Uber Rejects Proposal That Would Legalize Its Service in Brazil’s Largest City

SÃO PAULO – Uber rejected a proposal in São Paulo that might have legalized the ride-hailing service there.

On Thursday, Mayor Fernando Haddad of São Paulo said he was signing a bill that imposed fines and vehicle seizures on drivers of unauthorized ride-hailing services, a category that includes Uber. At the same time, the mayor promised to authorize 5,000 drivers in a new category called “black taxis,” offering a way for many of Uber’s drivers to work legally.

Under the “black taxis” definition, the cars must be painted black and be no more than five years old, and they will only be available for hire via app. Drivers will also have to pay a still-to-be-determined licensing fee. “We are going to incorporate innovation without losing control,” the mayor said.

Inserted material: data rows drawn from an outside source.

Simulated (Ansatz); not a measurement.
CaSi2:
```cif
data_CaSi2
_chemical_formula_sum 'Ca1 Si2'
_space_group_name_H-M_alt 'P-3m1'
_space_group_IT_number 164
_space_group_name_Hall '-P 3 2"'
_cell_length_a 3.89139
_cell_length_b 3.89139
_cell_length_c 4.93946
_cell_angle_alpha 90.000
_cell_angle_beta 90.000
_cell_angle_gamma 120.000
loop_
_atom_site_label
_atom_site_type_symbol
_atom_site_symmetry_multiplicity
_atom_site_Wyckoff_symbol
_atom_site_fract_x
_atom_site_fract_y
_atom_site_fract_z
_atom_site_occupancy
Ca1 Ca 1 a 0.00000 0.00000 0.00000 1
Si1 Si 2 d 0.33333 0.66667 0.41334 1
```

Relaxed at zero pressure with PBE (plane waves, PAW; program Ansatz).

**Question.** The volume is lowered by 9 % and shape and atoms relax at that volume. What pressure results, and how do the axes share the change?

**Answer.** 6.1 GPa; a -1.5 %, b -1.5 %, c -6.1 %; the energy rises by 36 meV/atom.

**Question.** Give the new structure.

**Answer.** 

Uber on Thursday rejected the mayor’s proposal, saying in a statement that it “reaffirms that it is not a taxi company and therefore does not belong in any category of this type of service.” The statement called the new law “notoriously unconstitutional” and said the company would continue to operate normally in São Paulo.

The mayor also said Thursday he would form a “study group” to propose regulations for “new transport services,” and Uber said it was now waiting to see these proposals.

In the days leading up to the mayor’s decision, Uber had been urging Mr. Haddad to make the company part of his reform of the city’s transportation network, and it had been marketing itself as a response to Brazil’s surging unemployment.

Uber on Sunday also took out double-page advertisements in two of São Paulo’s leading newspapers in which it promised to create as many jobs in Brazil as five new car factories would.

Uber has been operating in a legal gray area in São Paulo. A court upheld the app’s right to operate in May, but the city transport authority has nonetheless been fining Uber drivers under existing rules banning clandestine transport services.

The company is still offering its services in Brazil’s second largest city, Rio de Janeiro, even though the mayor there signed a bill banning unauthorized passenger services last month.

A court order subsequently forbade Rio from fining an Uber driver, but a spokesman for Rio’s transport authority said that the court order applied only to the particular driver who had won it, and that the authority was still fining unauthorized drivers, including Uber’s.
On Wednesday, Rio’s government fined 12 drivers and seized their vehicles, though the spokesman did not say how many of the drivers worked with Uber.

Uber drivers in São Paulo and Rio said that the company reimbursed them for any such legal expenses, as it has done in other cities.